County Criminal Court: CRIMINAL LAW – Sentencing – The trial court erred in imposing discretionary fees without informing Appellant he had a right to a hearing to contest the amount. Since the trial court held corrected these errors within a reasonable amount of time, it still had jurisdiction even though more than sixty days had passed from Appellant’s motion to correct sentencing error. Dismissed as moot.  Golden v. State, No. CRC090905357CFAWS, (Fla. 6th Cir.App.Ct. July 19, 2010).

 

 

NOT FINAL UNTIL TIME EXPIRES FOR REHEARING AND, IF FILED, DETERMINED

 

IN THE CIRCUIT COURT FOR THE SIXTH JUDICIAL CIRCUIT

OF THE STATE OF FLORIDA IN AND FOR PASCO COUNTY, FLORIDA

APPELLATE DIVISION

                                                                     

 

TROY KENNETH GOLDEN,                             

          Appellant,

 

 

v.                                                                   UCN:  512009CF005357A000WS

                                                                      Appeal No.   CRC0905357CFAWS

                                                                      Lower No.    09-3785MMAWS

STATE OF FLORIDA,

          Appellee.

_______________________________/

 

Appeal from Pasco County Court

 

County Judge Anne Wansboro  

 

Thomas McLaughlin, Esq. 

for Appellant

 

Office of the State Attorney

for Appellee

 

 

 

ORDER AND OPINION

 

          Appellant challenges the $50 Public Defender attorney fee per Florida Statutes section 938.29 and a $50 Indigency fee per Florida Statutes section 27.52(1)(c).  To preserve a challenge to the fees and costs, a defendant must first file a motion to correct sentencing error pursuant to Florida Rule of Criminal Procedure 3.800(b)(2).  Appellant filed such a motion, which was deemed denied as the trial court did not rule on the motion within sixty days.  Fla. R. Crim. P. 3.800(b)(2)(B); Watts v. State, 973 So. 2d 1271, 1272 (Fla. 2d DCA 2008); Webster v. State, 998 So. 2d 655, 656 (Fla. 2d DCA 2008).  Therefore, Appellant has properly preserved this issue for appellate review.
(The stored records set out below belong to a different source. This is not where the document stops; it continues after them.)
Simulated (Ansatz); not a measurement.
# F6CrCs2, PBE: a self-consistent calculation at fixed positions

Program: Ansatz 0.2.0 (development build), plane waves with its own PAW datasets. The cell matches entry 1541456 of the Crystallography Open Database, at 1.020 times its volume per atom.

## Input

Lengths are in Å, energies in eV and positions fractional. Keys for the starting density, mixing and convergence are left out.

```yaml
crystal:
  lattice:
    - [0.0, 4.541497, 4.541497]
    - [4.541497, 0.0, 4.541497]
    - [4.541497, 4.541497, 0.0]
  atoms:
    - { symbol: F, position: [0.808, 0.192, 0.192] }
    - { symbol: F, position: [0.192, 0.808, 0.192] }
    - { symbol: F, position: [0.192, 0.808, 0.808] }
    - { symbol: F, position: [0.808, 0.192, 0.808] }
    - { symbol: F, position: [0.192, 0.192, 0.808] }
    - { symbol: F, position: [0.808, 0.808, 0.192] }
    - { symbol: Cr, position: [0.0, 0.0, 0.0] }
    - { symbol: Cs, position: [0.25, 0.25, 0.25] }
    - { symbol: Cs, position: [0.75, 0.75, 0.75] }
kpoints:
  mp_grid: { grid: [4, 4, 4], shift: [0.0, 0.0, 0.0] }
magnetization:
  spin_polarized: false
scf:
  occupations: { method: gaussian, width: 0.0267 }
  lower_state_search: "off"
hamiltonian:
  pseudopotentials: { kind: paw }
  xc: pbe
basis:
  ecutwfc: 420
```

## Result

          Appellant argues that the trial court improperly imposed Public Defender fees when the Public Defender advised the trial court that he had no prior contact with Appellant.  The Public Defender withdrew on the case prior to Appellant entering his guilty plea and being sentenced.  Florida Rule of Criminal Procedure 3.720(d)(1) provides that trial courts are required to give notice at sentencing of a defendant’s right to contest the amount of imposed attorney’s fees.  See Hayes v. State, 957 So. 2d 97 (Fla. 2d DCA 2007).  The record does not indicate that the trial court informed Appellant at sentencing of his right to a hearing to contest the fees.  Del Valle v. State, 26 So. 3d 650 (Fla. 2d DCA 2010); Hayes v. State, 957 So. 2d 97 (Fla. 2d DCA 2007).  Although Appellant further contends that he should not have to pay the application fee, that minimum fee of $50 is mandatory pursuant § 27.52(1)(c), Fla. Stat. (2009), and this Court cannot find any grounds to contest that amount.         

          During the pendency of this appeal, on April 15, 2010, the trial court corrected the error.  A hearing was held wherein the trial court determined what amount was reasonable and struck the $50 public defender fee for any services that might have been rendered.  Although sixty days had passed since Appellant filed his motion to correct sentencing error, the trial court still had jurisdiction because it ruled on the motion within a reasonable amount of time.  Schlabach v. State, 35 Fla. L. Weekly S 263 (Fla. May 20, 2010).  Any errors in sentencing have been properly corrected.           Therefore, this appeal is

DISMISSED AS MOOT.

DONE AND ORDERED in Chambers, at New Port Richey, Pasco County, Florida this 19th day of July 2010.

Original order entered on July 19, 2010 by Circuit Judges Stanley R. Mills, W. Lowell Bray, Jr., and Daniel D. Diskey.